All one needs to know, nothing one doesn’t
[ANTOINE, Giacomo?]. ELEMENTI DI GEOGRAFIA ad uso della gioventu' Giusta le piu recenti Osservazioni de' migliori Geografi, e le attuali Divisioni Politiche. Prima Edizione. In Bergamo: Presso Vincenzo Antoine, 1802. SOLD
FIRST EDITION. 8vo, pp. [viii], 158, woodcut vignette on title and final page of prelims; some inkspotting, browning, and staining (from use), but largely clean; in the original printed blue wrappers; some wear but still an attractive copy.
First edition (as unusually emphasised on the title) of this introduction to geography, possibly the work of the printer Giacomo Antoine, son of Vincenzo under whose imprint it appeared.

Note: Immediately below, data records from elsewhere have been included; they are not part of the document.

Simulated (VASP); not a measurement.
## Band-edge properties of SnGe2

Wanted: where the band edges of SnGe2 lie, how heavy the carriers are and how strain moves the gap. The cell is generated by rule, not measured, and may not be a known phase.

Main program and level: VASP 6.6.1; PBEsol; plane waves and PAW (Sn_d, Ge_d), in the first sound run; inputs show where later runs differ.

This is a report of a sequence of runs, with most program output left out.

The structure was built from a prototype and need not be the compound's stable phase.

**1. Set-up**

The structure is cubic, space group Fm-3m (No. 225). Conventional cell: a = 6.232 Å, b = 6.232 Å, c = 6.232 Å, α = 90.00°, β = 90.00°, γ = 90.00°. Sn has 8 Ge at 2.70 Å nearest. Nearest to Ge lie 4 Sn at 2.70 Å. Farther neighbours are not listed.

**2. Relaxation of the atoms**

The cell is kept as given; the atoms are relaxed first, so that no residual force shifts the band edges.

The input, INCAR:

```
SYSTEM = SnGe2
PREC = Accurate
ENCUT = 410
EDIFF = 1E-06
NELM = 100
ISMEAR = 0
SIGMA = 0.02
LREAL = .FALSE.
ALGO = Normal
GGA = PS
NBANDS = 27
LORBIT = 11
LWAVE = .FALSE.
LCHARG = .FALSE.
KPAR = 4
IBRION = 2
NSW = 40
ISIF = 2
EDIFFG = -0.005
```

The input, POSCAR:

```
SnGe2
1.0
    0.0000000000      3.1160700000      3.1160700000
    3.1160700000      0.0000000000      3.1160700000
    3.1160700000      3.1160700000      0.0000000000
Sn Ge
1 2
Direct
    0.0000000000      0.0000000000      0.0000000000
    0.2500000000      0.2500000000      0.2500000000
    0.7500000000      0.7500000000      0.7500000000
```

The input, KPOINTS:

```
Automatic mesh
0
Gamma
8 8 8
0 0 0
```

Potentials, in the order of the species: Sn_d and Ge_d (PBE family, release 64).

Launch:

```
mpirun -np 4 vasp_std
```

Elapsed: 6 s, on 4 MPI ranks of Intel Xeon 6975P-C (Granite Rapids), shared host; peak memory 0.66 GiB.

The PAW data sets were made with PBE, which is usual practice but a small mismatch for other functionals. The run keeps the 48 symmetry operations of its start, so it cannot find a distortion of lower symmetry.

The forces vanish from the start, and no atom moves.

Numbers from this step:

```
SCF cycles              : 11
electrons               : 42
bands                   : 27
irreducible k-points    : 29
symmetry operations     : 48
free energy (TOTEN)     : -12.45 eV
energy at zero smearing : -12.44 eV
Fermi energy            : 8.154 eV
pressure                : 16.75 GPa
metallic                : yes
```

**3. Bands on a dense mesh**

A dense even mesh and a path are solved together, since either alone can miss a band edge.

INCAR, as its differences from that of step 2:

The book is divided into three parts, with the first describing the basic division of the Earth into continents and each continent’s shape, borders, mountains, seas and islands, and principal cities. The remaining two parts deal in more detail with the individual countries on each continent. In each case, starting with Great Britain, the book describes the country’s location, its political and geographic divisions and their populations, its islands where applicable, its foreign possessions (a rather longer list in the case of Britain than with some other entries), its principal mountains and rivers, its system of government, the main religion (it may come as a surprise to adherents of the Church of England that they are ‘L’episcopale deltta anche Anglicana, o Calvinista’), natural resources, and populations.
This is not a book for the student who wants to go into depth, but more a little factual reference. The publisher’s note at the start mentions that there are a number of very detailed geographical studies... ‘But amidst all these voluminous and learned works, the public desired a simple work that would be useful and accessible to studious youth. Such productions are ordinarily either insufficient because they are too brief, or less accurate or interesting because of a lack of new discoveries, or of recent changes brought about by military and political events. We have therefore made sure that this edition, while satisfying the desire of the public, will be free of both these defects.’
A second edition appeared two years later; both are rare.
See Barbara Cattaneo, “Editoria a Bergamo tra ‘700 e ‘800. Il caso degli Antoine”, Atti dell’Ateneo di Science, Lettere ed Arti di Bergamo vol. 60, 1999, 223-234; this edition not in OCLC, which records a single copy of the 1804 second edition at NYPL; SBN (IT\ICCU\UBOE\047331) records an incomplete copy at the University of Bologna, and copies at the Braidense and the University of Naples.